Astronomers have observed an extra-solar planet about 117 light-years from earth that boasts the most eccentric orbit yet seen.
A team led by San Francisco State University astronomer Stephen Kane, detected a signal of reflected light from the planet known as HD 20782 — a “flash” of starlight bouncing off the eccentric planet’s atmosphere as it made its closest orbital approach to its star.
“The reflected light could tell researchers more about how the atmosphere of a planet like HD 20782 responds when it spends most of its time far away from its star, “but then has a very close approach where it’s flash-heated by the star,” Kane said in a press release.
An artist’s rendering shows the planet HD 20782, the most eccentric planet ever known, passing its star in close orbit. SF State Assistant Professor of Physics and Astronomy Stephen Kane is the lead author on a study detailing the planet’s highly irregular orbit. Credit: NASA
While the planets in our solar system have nearly circular orbits, astronomers have discovered several extrasolar planets with highly elliptical or eccentric orbits and earlier observations of HD 20782 suggested that the planet might have an extremely eccentric orbit.
HD 20782 has the most eccentric orbit known, measured at an eccentricity of .96. This means that the planet moves in a nearly flattened ellipse, traveling a long path far from its star and then making a fast and furious slingshot around the star at its closest approach.
“At the furthest point in its orbit, the planet is separated from its star by 2.5 times the distance between the sun and Earth. At its closest approach, it ventures as close as .06 of that same Earth-sun distance — much closer than Mercury orbits the sun, said Kane, an assistant professor of physics and astronomy.
This graphic shows the orbit of the planet HD 20782 relative to the inner planets of our solar system. HD 20782’s orbit more closely resembles that of a comet, making it the most eccentric planet ever known.
The latest observation suggests that HD 20782 may be cloaked under a highly reflective cloud cover, much like Jupiter.
“The atmosphere of the planet [HD 20782] doesn’t have a chance to respond,” Kane said. “The time it takes to swing around the star is so quick that there isn’t time to remove all the icy materials that make the atmosphere so reflective.”

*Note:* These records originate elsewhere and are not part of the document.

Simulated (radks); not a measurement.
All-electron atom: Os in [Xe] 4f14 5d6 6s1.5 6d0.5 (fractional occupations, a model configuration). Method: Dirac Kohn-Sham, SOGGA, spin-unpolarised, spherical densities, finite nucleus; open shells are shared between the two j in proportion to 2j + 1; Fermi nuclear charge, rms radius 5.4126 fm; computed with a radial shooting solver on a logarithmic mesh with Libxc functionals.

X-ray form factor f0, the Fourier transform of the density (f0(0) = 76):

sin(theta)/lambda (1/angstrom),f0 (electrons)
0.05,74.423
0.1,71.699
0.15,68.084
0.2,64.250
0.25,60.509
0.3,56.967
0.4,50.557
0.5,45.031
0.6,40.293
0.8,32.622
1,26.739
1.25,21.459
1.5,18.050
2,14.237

Astronomers can’t determine the exact makeup of HD 20782’s atmosphere yet, but this newest observation does suggest that it might have an atmosphere with Jupiter-like, highly reflective cloud cover.
“When we see a planet like this that is in an eccentric orbit, it can be really hard to try and explain how it got that way,” Kane explained.
“It’s kind of like looking at a murder scene, like those people who examine blood spatter patterns on the walls. You know something bad has happened, but you need to figure out what it was that caused it.”
The discovery was announced in The Astrophysical Journal.